Our international lawyers draft more NNN Agreements than any other agreement. These agreements are used to protect your confidential information and confidentiality and they protect against the company or person to whom you reveal the information using your information to compete against you or go around you to your own customers or clients. The three Ns are for Non-Compete, Non-Circumvent, and Non-Disclosure. These contracts are commonly used before revealing anything important to anyone, such as your technology, designs, or customer lists, whether those qualify for trade secret protection or not.
Because our international attorneys so often draft NNN Agreements, we have a template email we send to our clients (modified each time to suit the particular situation) explaining the customized NNN Agreement we have just drafted for them and what they should do with that agreement going forward. The below is such an email and I write about it because it not only explains how NNN Agreements should be employed, it also explains what makes NNN Agreements different from traditional NDA Agreements and why NNN Agreements are so important.

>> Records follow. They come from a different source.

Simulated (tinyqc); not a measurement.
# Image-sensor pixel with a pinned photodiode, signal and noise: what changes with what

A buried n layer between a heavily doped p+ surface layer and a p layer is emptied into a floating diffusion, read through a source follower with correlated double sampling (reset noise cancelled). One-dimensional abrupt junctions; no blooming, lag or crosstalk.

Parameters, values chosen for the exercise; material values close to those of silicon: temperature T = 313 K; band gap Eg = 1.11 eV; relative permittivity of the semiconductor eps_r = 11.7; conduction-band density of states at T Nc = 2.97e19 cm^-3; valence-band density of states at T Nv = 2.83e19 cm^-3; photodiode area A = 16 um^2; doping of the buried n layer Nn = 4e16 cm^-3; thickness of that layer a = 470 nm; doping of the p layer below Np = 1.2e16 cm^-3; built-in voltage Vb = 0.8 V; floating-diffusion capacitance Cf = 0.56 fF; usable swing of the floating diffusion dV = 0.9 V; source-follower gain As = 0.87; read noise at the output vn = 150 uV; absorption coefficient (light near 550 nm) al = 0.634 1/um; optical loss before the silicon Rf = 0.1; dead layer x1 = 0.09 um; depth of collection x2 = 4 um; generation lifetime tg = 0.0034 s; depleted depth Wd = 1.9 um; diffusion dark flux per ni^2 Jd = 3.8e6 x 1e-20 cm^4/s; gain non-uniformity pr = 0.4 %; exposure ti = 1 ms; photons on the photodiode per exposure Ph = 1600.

Attached please find an English/Chinese draft NNN Agreement for use with [XYZ company]. My comments follow:
1. This is not a traditional US-style NDA agreement. A traditional NDA agreement relies on the concept of trade secrecy. Under this sort of an agreement only something that qualifies now and later as a trade secret is entitled to protection. As a practical matter, the information you will be disclosing will almost never meet the technical legal standard for trade secrecy. Therefore this NNN takes a different and more effective approach. We write this to prevent your counter-party from using the information you give them in competition with you.
2. The agreement has no set term. In other words, [XYZ Company] can NEVER use your confidential information; it is a permanent obligation.
3. The agreement holds the receiving party [XYZ Company] liable for any damages caused by a related party in violation of the agreement as if the act were committed by the receiving party.
4. The agreement provides for contract damages in a specific monetary amount for every act of breach. This provision provides two primary benefits. First, it makes clear to [XYZ Company] that it will face real and quantifiable consequences each time it breaches the NNN agreement. Second, a specific monetary amount provides for a specific minimum level of damages which then provides a court with the basis for a pre-judgment seizure of assets. A credible threat of your seizing [XYZ Company] assets greatly increases the likelihood of [XYZ Company] abiding by your NNN agreement. This amount needs to be a reasonable pre-estimate of your damages as a result of XYZ Company’s violation of the NNN. The amount we have set for contract damages in your contract is fairly standard for this sort of transaction in _________ [country].
5. This agreement gives you the right to enter into an NNN with a subcontractor. Regardless of whether you enter into such a separate agreement, the receiving party will be liable for any damages caused by a subcontractor in violation of this agreement on the same basis as if the act were committed by the receiving party.
6. I was able to confirm [XYZ Company’s] name and address information against the relevant government website. According to available government data, ________’s title at the company is manager and executive director and I have inserted this information into the agreement.
7. If XYZ Company accepts the terms of the agreement, you should go first by signing and dating this agreement and then sending it to [XYZ Company]. You should wait until you get this agreement back, fully executed, before you disclose any confidential information.
Please review and get back to me with any questions.